When is the right time to invest in an RRSP?
When is the right time to invest in an RRSP?
RRSPs can certainly be a great tool for building your retirement nest egg and help you retire on time, but you need to analyze your personal situation first before making a decision. Based on your circumstances it could be wise to contribute, not contribute or withdraw funds.
Surprisingly, many people say that they don’t like investing in RRSPs, and that RRSPs are ineffective. This could certainly be true for some individuals in certain situations but as a wide-sweeping statement, it is certainly wide of the mark. When people ask what my thoughts on RRSPs are, I always say it depends entirely on the individual and their specific situation. Below I will go through the situations that four hypothetical taxpayers are in and explain why contributing to an RRSP may, or may not, make sense for each.
The main factors to take into account with all of the below scenarios are: how old the individual is, and at what stage of their career they are? Is there a probability that their income will be much higher, or lower, in a few years? When they plan on withdrawing the money from their RRSP, will they be in a higher tax bracket than when they contribute, lower tax bracket or the same?

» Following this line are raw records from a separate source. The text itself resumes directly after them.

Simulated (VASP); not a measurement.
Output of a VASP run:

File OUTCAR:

The key rule of thumb with RRSPs is that you should contribute when in a high marginal tax rate, and withdraw when you are in a lower one.
Tom, age 24: Low-income earner in the early stages of his career, expects income to rise in the next 2 – 5 years.
In B.C., if you are earning $40,000 annually, your marginal tax rate would be 20.1%. If your income is $60,000 your marginal tax rate would be 28.2%. Tom is earning $40,000 now but thinks that in the next couple of years he will progress in his career and possibly earn around $60,000+. For Tom it would be best to wait to contribute to an RRSP until he is earning more as his tax deduction and return will be greater (8.1% greater in this case). His RRSP room from 2020 will still be available in years to come, as since 1991 the federal government has allowed taxpayers to carry forward their unused RRSP room. For Tom, earning $40,000 today, contributing to a TFSA and utilizing this room ($6,000 in 2020) is the best way to earn returns tax-free. Broadly speaking, I suggest that people with a marginal tax rate of 25% or lower should use TFSAs instead of RRSPs.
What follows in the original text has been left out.